The sort of thing you’re talking about will be facilitated by the “second mode” spiff talks about above.
To do what you are talking about today, you’d need to maintain your own logic to compose an animation and perform constraining like holding a ball, in your engine. You can still use a USD file to carry the skin bindings and weights, but you’ll need to do that composition yourself.
Encoding a change of scene hierarchy at a particular time, ie. in the USD file, a character catches a ball at 5 seconds, and the ball is therefore reparented, is not something you can do. This would be accomplished by animating a constraint weight from zero to one, but USD doesn’t currently have this concept; constraints will be enabled by OpenExec. This pattern is not the general pattern you need in a game in any case, although it has uses of course.
As an example game to illustrate why, a ball player has two hands. the game has eight balls, and twelve players. It’s not practical or efficient at runtime to have all the possible constraints encoded in the scene. In this case, everything would be tied up in game state logic ~ balls are either in free flight, or held in a particular hand by a particular character; and your engine would be responsible per frame to either evolve the ball’s position by physics, or to teleport it to the player’s hands.
You could also parent and unparent the ball to the hand, given a joint hierarchy, of course. But that is bending the use case of UsdSkel to the breaking point.
There are two concerns at work here, which are superficially related to the degree that it seems like UsdSkel solves for it.

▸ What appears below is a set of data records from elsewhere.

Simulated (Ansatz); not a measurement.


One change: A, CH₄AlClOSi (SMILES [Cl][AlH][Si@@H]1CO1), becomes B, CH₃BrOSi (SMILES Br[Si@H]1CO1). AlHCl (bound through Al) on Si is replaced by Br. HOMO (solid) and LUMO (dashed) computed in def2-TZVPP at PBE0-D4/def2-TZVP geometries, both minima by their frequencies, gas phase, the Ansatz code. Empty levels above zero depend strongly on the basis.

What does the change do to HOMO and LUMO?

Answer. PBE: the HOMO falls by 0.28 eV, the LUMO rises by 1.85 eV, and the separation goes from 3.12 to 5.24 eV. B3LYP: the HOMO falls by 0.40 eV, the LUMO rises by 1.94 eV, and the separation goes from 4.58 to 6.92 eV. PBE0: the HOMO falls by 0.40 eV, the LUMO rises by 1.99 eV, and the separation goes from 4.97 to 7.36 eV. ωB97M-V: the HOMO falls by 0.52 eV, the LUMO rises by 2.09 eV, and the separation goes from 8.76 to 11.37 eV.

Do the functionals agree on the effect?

One concern is encoding the data required by linear-blend skinning. The second concern is a hierarchy of joints meant to pose the character. Although these are commonly the same in games, they are equally commonly not the same. For example, a skin-bind skeleton may have a great many bones that are unrelated to posing. For example, there may be a computed secondary bone whose purpose is to prevent a shoulder shape from collapsing. This bone is necessary for LBS, but it is not something an animator will pose. Similarly, there may be a ragdoll hierarchy for physics. This may have twenty crucial bones for posing, and not the hundred bones in the character. At runtime, the game engine constrains the LBS skeleton to the ragdoll skeleton, and also, the game engine computes in some manner the locations of the 80 other bones not in the ragdoll.
All of this is to say, that when we get to a joint based skeleton, we should also consider the need of constraining an animator’s posing rig skeleton (which likely has additional non skin-bound joints) to an LBS skeleton, or constraining a sparse ragdoll to an LBS skeleton, presumably via OpenExec. At that point USD will have ways to describe game-like functionality.